The second half of 2012 experienced a pick-up in prices, but much of this was a result of prices bottomed out in June before coming back to a more normalized level.
While Conway prices were more depressed than Mont Belvieu for much of 2012, this situation reversed course in the final weeks of the year as pipelines bringing additional supplies from the Eagle Ford and Permian basin were brought online.
Although there are concerns that ethane crackers are not being brought online at a quick pace, it is important to note that the ethane market should experience a pick-up in 2013 as it benefits from a full-year of steady cracking capacity.
The NGL that suffered the most in 2012 was undoubtedly ethane, which experienced decreases as demand was lessened for much of the year due to several important ethane crackers undergoing turnarounds and expansions in the Gulf Coast.
In addition, propane became more attractive to crackers as a feedstock as ethylene co-product prices rose and propane prices dropped as a result of a warm winter that drastically affected heating demand.
Ethane prices began the year at an average of 65¢ per gallon (/gal) at Mont Belvieu in January with an average margin of 43¢/gal in the month. By the end of the year, this average price had decreased 65% to 23¢/gal in December while the margin took a 98% nosedive to 1¢/gal.
As bad as these figures were, Conway prices and margins were much worse, as they spent much of the year in a negative state that caused ethane to be rejected throughout the Midcontinent and Rockies for much of the second half of 2012.
While the average price of E-P mix, which is how the product is traded at Conway, fell from an average of 29¢/gal in January to 18¢/gal in December, it fell as low as an average of 7¢/gal in June. Conway E-P mix produced a theoretically positive average margin of 6¢/gal in January before closing the year with an average margin of negative 4¢/gal in December.
It is likely that ethane prices and margins will continue to struggle for at least the beginning of 2013. According to Peter Fasullo, principal at En*Vantage Inc., the market needs to continue to reject ethane until March at the earliest, while the ethylene industry operates at 95% of nameplate capacity to bring itself back into balance.

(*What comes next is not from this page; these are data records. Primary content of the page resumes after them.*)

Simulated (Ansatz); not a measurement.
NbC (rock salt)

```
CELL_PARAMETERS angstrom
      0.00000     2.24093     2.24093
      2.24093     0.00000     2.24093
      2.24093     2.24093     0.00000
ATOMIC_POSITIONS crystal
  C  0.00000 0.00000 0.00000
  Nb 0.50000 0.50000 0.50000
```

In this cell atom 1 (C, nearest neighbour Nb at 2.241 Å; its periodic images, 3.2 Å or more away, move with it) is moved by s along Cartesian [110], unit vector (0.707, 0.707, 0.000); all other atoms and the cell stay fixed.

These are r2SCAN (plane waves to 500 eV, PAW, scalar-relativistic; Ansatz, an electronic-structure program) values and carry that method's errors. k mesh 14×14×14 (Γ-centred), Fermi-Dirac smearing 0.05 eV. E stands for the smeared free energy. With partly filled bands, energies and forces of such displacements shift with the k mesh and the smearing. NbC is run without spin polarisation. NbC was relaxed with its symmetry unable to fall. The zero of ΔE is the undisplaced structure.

Although propane prices and margins remained profitable at both Conway and Mont Belvieu, they also lost considerable value throughout 2012. However, the outlook for 2013 is more positive for propane.
It is unlikely that the U.S. will face another winter like the one of 2012, which the U.S. National Climatic Data Center determined was the fourth-warmest winter in the more than 100 years it has kept track of temperatures.
Normalized winter temperatures should to balance propane inventory levels as export capacity will be increased once Enterprise Products Partners completes expansions to its export unit on the Houston Ship Channel. These expansions are expected to increase capacity by 3.5 million barrels (bbl.) per day to approximately 7.5 million bbl. per day.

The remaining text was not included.